The chapters in this edited volume feature the work of senior and junior scholars from the fields of communication, journalism, and political science employing content analytic, experimental, survey, historical, and rhetorical research methodologies. Analyses of the rise of the 24-hour news cycle, the range of partisan news sources, and the role of social media algorithms in political campaigns yield insights for our media and information ecosystems. A key theme across these chapters is how right-wing channels and communications help and hinder partisan fragmentation, a condition whereby novice elected officials create personal conservative brands, appeal to the base through partisan media, and complicate senior leadership’s ability to engage in bargaining, compromise, and deal-making. This volume interrogates conservative media and messaging to track where these processes came from, how they functioned in the 2016 U.S. presidential campaign, and where they may be going in the future.

This book will interest scholars and upper-level students of political communication, media and politics, and political science, as well as readers invested in today’s political media landscape in the United States.

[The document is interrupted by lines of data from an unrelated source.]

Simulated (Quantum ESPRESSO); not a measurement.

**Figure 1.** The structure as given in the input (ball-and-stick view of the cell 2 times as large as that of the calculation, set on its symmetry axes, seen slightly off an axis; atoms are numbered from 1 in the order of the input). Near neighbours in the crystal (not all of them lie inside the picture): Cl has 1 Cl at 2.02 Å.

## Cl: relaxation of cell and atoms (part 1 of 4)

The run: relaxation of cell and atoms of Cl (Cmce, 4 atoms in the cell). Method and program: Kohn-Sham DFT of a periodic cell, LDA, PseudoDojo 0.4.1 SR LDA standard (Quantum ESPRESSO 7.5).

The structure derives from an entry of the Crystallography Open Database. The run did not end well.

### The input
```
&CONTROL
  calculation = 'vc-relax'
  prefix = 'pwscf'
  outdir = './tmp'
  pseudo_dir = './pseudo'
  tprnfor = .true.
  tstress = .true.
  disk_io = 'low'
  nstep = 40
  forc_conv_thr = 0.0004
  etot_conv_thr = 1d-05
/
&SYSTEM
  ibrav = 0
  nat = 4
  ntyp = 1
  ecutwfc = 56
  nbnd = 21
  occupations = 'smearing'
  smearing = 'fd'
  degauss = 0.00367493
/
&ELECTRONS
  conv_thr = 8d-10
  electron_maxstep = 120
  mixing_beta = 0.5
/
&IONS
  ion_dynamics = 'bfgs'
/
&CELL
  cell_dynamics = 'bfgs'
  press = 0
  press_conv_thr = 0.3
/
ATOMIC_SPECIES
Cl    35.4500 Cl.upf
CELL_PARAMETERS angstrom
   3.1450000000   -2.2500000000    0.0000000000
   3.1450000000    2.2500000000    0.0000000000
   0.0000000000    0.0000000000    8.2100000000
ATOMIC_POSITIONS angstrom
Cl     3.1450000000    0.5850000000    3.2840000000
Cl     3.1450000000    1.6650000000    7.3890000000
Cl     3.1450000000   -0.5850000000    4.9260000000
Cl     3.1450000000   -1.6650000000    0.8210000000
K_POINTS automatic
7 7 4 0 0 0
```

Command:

Sharon E. Jarvis is Professor, Department of Communication Studies, and Associate Director of Research at the Annette Strauss Institute for Civic Life at the University of Texas at Austin. Her books include Votes That Count and Voters Who Don’t: How Journalists Sideline Electoral Participation (Without Even Knowing It) (with Soo-Hye Han), Political Keywords: Using Language that Uses Us (with Roderick P. Hart, Deborah Smith-Howell, and William Jennings), and Talk of the Party: Political Labels, Symbolic Capital & American Life. Her research focuses on political language, partisan communication, and persuasion.